A dismayed head of the national amateur boxing team to the last Olympic Games swore and called out the name of Manny Pacquiao in desperation close to the end of the last Olympic Games.
Ricky Vargas, now also president of the Philippine Olympic Committee, felt terribly disappointed after their best, hardest efforts proved futile during the 2016 Rio de Janeiro Olympiad.
Give this to Manny Pacquiao, Vargas was supposed to have cried. He had wanted the eight-division world title winner to take over and rescue the national amateur boxing program.
Next, Ed Picson, executive director of the Association of Boxing Alliances in the Philippines (Abap), would rue the fact that their efforts would be capped with our lone Olympic qualifier in boxing Rogen Ladon freezing and bombing out in his first preliminary bout in Rio.
“We’ve done everything possible, what went wrong?” Picson wondered.
Nothing clear has been reported on what remedies or changes, if any, the Abap has introduced.
Two weeks ago, immediately before the POC polls, this reporter would learn that members of national boxing team, numbering a dozen, have been holed out in the Abap training camp in Baguio City.
They must be mulling something great with the national coaches in time for the next Asian Games in August.
Yesterday, it was reported that coaches Pat Gaspi and Roel Velasco were preparing the national boxers for a grueling road to the Asian Games, where they expect to bounce back and reap rewards.
No specifics on the conditioning and training regimen.
“The national boxing team is eyeing training and competition in Cuba and Italy,” reported Roderick Osis of the Baguio Sun Star, quoting coach Gaspi.
“Coach Velasco said the team will also see action in Poland for the Asiad buildup,” the report added.
Based on camp movements, there would be other foreign trips and competition for the national squad before the Asian Games.

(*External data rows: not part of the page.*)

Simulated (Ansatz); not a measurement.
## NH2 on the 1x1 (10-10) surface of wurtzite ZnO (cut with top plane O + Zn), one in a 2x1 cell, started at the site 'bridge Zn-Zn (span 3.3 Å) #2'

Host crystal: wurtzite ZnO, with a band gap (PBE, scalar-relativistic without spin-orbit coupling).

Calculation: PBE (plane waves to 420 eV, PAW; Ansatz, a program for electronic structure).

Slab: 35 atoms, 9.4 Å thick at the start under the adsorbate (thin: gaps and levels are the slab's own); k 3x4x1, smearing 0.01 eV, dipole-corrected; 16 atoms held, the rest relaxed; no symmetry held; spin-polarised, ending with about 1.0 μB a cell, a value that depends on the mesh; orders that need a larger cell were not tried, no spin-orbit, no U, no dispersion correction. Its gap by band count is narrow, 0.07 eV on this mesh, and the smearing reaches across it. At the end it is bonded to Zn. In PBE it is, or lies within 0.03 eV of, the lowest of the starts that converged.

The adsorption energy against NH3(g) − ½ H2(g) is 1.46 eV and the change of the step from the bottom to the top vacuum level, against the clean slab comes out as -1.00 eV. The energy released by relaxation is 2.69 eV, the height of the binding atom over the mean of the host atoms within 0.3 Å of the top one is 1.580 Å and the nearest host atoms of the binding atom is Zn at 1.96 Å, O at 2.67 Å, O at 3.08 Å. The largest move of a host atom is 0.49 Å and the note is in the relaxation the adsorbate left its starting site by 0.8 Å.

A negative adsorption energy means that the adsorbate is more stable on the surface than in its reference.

Velasco, bronze medalist in the 1992 Barcelona Olympics, said the foreign stints should help expensively in preparing the national boxers for the Asian Games, from where they returned without a single gold medal four years ago.
Of course, foreign training and competition was never a sure-fire method for success.
“The boxers and their handlers went on extensive sight-seeing tours,” noted Manny Lopez, immediate past president of the Abap, in explaining what had really gone wrong with the national boxing team in Rio four years ago.